Bryant’s helicopter left Santa Ana in Orange County, south of Los Angeles, shortly after 9 a.m. and circled for a time just east of Interstate 5, near Glendale. Air traffic controllers noted poor visibility around Burbank, just to the north, and Van Nuys, to the northwest.
After holding up the helicopter for other aircraft, they cleared the Sikorsky S-76 to proceed north along Interstate 5 through Burbank before turning west to follow U.S Route 101, the Ventura Highway.
Shortly after 9:40 a.m., the helicopter turned again, toward the southeast, and climbed to more than 2,000 feet. It then descended and crashed into the hillside at about 1,400 feet, according to data from Flightradar24.
When it struck the ground, the helicopter was flying at about 184 mph and descending at a rate of more than 4,000 feet per minute, the data showed.
Federal transportation safety investigators were on their way to the scene. Among other things, they will look at the pilot’s history, the chopper’s maintenance records and the records of its owner and operator, said NTSB board member Jennifer Homendy at a news conference.
According to TMZ Sports and The New York Times, Bryant’s daughter Gianna was also killed in the crash. NBA Commissioner Adam Silver also confirmed the death of Bryant and his daughter in a statement.
“The NBA family is devastated by the tragic passing of Kobe Bryant and his daughter, Gianna,” Silver said.
The Los Angeles County Sheriff’s Office said in a Sunday afternoon press conference there were nine people listed on the helicopter’s manifest and all were believed to be dead. Police did not confirm any of the identities of the victims.
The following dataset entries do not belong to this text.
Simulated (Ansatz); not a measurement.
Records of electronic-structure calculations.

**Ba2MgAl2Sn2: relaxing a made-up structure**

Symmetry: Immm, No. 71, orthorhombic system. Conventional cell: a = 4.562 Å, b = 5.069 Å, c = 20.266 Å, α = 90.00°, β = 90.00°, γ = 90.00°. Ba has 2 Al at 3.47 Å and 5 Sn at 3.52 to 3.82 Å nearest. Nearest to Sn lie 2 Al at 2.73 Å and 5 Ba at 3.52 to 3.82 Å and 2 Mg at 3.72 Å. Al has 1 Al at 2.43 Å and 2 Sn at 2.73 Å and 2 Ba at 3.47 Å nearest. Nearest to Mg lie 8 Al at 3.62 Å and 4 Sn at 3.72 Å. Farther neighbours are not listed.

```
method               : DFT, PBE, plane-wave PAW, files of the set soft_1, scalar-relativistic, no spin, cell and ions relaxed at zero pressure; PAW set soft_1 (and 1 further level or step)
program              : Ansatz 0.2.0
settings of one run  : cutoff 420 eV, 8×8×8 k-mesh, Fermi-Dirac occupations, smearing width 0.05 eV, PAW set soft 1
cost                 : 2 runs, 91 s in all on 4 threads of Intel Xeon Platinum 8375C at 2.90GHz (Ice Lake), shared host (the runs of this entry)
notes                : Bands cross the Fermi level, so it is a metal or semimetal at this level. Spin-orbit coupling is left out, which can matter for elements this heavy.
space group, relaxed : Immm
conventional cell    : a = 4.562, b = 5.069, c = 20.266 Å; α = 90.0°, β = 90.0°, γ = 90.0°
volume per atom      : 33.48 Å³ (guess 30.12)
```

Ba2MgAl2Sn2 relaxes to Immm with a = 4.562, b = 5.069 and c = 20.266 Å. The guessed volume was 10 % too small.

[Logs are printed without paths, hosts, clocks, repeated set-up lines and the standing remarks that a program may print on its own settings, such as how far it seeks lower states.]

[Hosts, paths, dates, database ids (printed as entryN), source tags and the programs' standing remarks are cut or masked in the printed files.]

Orange Coast College said its head baseball coach, John Altobelli, was also among those killed. A family member told CNN Altobelli’s daughter and wife were also aboard the helicopter.
Christina Mauser, an assistant girls basketball coach at the Harbor Day School in Corona del Mar, was also identified as a victim, according to KTLA. Matthew Mauser, her husband, took to Facebook to announce the loss.
“My kids and I are devastated. We lost our beautiful wife and mom today in a helicopter crash. Please respect our privacy. Thank you for all the well wishes they mean so much,” he wrote in a post.